Cobalt explorers remain unfazed by an industry push to engineer the material out of electric vehicle batteries, saying exponential growth occurring in new energy vehicle sales will spur significant global demand, even if the proportion of cobalt used in each battery is halved.
Since the end of 2016, the price of cobalt traded on the London Metal Exchange has more than doubled as global supply – most of which comes from mines in the Democratic Republic of Congo – has struggled to keep pace with growing demand.
Surging demand for cobalt has been driven by a rapidly increasing take-up of electric vehicles, particularly in China, with the metal a key ingredient in lithium-ion batteries.
Battery manufacturers responded to the scarcity by seeking to use less cobalt, with Tesla founder Elon Musk and Japan’s Panasonic both making worldwide headlines with their plans to achieve zero cobalt usage.
But that’s not necessarily bad for prospective cobalt producers, according to the Sean Gregory, chief executive of cobalt explorer Barra Resources.
Speaking at the 2018 World Mining Summit, hosted in Perth last month by Clariden Global, Mr Gregory acknowledged that a substitution of materials away from cobalt was occurring, but remained confident around the growth prospects for new producers.
“The main battery chemistry at the moment is 6-2-2, which is six parts nickel, two parts magnesium, two parts cobalt, but the industry is moving towards an 8-1-1 chemistry – moving from 20 per cent cobalt in the battery to 10 per cent cobalt in the battery,” Mr Gregory said.
“That’s driven by the necessity of the supply shortage.
“But despite that reduction in proportion, the growth is still exponential.”

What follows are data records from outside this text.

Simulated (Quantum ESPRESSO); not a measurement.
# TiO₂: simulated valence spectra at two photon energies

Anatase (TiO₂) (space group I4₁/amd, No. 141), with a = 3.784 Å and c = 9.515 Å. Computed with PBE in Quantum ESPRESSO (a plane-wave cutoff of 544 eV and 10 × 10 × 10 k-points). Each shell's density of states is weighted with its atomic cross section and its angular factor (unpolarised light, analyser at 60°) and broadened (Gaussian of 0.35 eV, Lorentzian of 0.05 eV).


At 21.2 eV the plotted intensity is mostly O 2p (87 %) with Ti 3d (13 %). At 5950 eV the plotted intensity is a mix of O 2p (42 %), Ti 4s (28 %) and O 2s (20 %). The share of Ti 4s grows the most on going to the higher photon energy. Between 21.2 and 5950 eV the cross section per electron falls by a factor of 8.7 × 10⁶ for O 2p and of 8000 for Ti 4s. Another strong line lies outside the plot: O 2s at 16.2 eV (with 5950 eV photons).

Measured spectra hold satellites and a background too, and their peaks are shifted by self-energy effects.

Cobalt Blue chief executive Joe Kaderavek, also presenting at the World Mining Summit, was similarly dismissive of the potential for the metal to disappear from lithium-ion batteries.
Mr Kaderavek said the technology required to reduce cobalt to around 10 per cent of the material in an electric vehicle battery would not be widely available until around 2022.
“You are approaching the theoretical limit of how much cobalt you can rip out of the cathodes,” Mr Kaderavek said.
“Cobalt is, in my terminology, like a glue.
“It effectively provides a stabilising agent for the cathode while it is going through tremendous shocks.
“The 8-1-1 chemistry represents the theoretical minimum for cobalt in a cathode.
“Interestingly, when you see an 8-1-1 car in 2022 and beyond, it will come with its own thermal management software, it will have a circuit breaker built into the software of the car to stop you overstressing the battery.”
Mr Kaderavek said Cobalt Blue’s forecasts, which he described as conservative, indicated cobalt demand would grow by a factor of 70 per cent over the next 10 years.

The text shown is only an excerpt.